Amerika

Furthest Right

Red light cameras: like the drug war, a slippery slope

I’ve noticed these annoying little gadgets in the news more lately. They’re our latest fascination because they make it so easy to do something — but the definition of that something keeps expanding.

It’s what they call a “slippery slope” because once you start descending it, you slip and slide and gain speed and soon you’re into a much more serious business than you started out with.

Chicago could rake in “at least $200 million” a year — and wipe out the entire projected deficit for 2009 — by using its vast network of redlight and surveillance cameras to hunt down uninsured motorists, aldermen were told today.

An estimated 24 percent of all vehicles on the nation’s roadways are not insured, adding $100a year to the annual insurance rate paid by responsible motorists.

But, aldermen clearly had dollar signs in their eyes after hearing InsureNet’s pitch to enlist the city’s entire network of surveillance cameras — and install new ones at high-traffic locations — in the hunt for the uninsured.

The Sun Times

When there’s a hammer lying around, the temptation to use it occurs — even if that use is to bash someone’s head in. We either try to target the tool, or the temptation.

With automated ticketing cameras, as with most technology, we have a tool that carries temptation in itself: without anyone even having to use it, it automagically gets those bad guys and makes life cheaper for the rest of us.

We knew that this would happen because these cameras have two temptations:

  1. Get the bad guys
  2. Hey, a little profit never hurt anyone, and we’re broke

But being broke for a government is a self-fulfilling prophecy. Get more money, spend more money, thus need more money. It’s like expanding your farm: every time you add an acre, you need more money to plant, water, dig, etc. that new acre.

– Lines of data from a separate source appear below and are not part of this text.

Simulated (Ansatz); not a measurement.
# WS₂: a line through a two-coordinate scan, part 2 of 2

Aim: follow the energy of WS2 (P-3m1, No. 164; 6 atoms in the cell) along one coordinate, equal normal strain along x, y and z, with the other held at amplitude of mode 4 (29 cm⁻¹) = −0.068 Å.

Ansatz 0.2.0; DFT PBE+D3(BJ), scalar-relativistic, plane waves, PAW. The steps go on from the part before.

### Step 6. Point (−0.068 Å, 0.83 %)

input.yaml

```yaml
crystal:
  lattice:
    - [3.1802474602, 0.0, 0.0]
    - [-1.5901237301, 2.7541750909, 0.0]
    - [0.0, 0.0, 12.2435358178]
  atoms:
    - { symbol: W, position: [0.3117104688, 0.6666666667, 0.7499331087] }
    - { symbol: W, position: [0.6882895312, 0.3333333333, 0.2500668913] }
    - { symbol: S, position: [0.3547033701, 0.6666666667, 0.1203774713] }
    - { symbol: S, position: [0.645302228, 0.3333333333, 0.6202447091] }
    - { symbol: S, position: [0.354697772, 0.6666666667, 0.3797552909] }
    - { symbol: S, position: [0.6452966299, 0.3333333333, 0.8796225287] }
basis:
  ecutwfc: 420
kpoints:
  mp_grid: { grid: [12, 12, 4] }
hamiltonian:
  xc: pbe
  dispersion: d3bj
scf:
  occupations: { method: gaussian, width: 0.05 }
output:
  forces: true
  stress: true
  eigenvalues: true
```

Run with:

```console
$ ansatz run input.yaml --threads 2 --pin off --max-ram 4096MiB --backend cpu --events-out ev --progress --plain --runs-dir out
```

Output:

At the nexus of “profit” and “bad guys” is a dangerous interzone where no one really cares about the victims, and everyone wants the cash or cash saved. Sin taxes. Prison rape. Even internet piracy. Our moral justifications become weapons because by assessing someone as a bad guy, we make it OK to take from them.

As more cities sign up and others invest their profits into more cameras, those companies expect increased revenue for years to come.

What’s less clear is whether the cameras improve safety. While studies show fewer T-bone crashes at lights with cameras and fewer drivers running red lights, the number of rear-end crashes increases.

The largest red-light camera company, Redflex Traffic Systems of Scottsdale, operates red-light or speed cameras in 22 states, and added 79 cities last year. It signed a $32 million maintenance contract with Chicago last fall, and in just the last three weeks of last year, Redflex added five new cities.

Redflex saw net, after-tax profits of $10.6 million in fiscal year 2008, up from $7.3 million the year before.

That ticket in Clive shows why: More than half of the $75 fine went to Redflex.

SJMN

Half of the profit goes to the corporation that installed the cameras. But still, “new” money goes to the city.

And when they spend more money, they need more money, and start looking for a way to add more to their coffers.

Have we seen this pattern before?

The Drug War cost law enforcement agencies lots of money to fight everyday. When they seized guns and drugs, those items get destroyed, but what happens to money and cars impounded from these crimes? It actually gets reinvested to get narcotics off the streets,

This equipment was made possible through drug forfeiture money that comes from car auctions and money seizures.

“We’ve been able to buy equipment if the city itself were having to fund it we would not be able to get,” Chief Torres said. “They just would not be able to afford it.”

Some critics accuse these officers who regularly patrol roadways of being highway pirates, but top-ranking officers said they make sure the seizures are tied to drugs.

In Jim Wells County, nearly $300,000 bought new patrol cars, laptop computers four drug dogs and a bomb sniffing dog.

KIIITV

The war on some drugs (conspicuously, alcohol and tobacco were left out) introduced this concept of zero tolerance seizure: if we find any drugs or drug money on your property, we seize it.

Boats. Cars. Houses. Even business complexes. Where does it end? Well, we always need money, and they’re still bad guys.

I am not against destroying parasites, or exiling bad guys. I am not really against confiscating their property. But I would like to point out that it’s a slippery slope. The first generation sets it up, and uses it responsibly. When there’s new personnel, or new budget shortfalls, the use gets expanded. Inch by inch, it creeps outward.

Red light cameras are going the same way. At first the justification was that we would bust those who run red lights and make the streets safer… and profit. But that cause/effect gets reversed, and so when we need some profit to fill up budget shortfalls, we go looking for new bad guys.

There’s a disturbing possibility that search doesn’t end. Using non-green lightbulbs? Smoking in bed? Haven’t paid your TV tax? Here they come, because you’re now a source of profit, having made yourself a “bad guy” by the ever-increasing definition of the hour.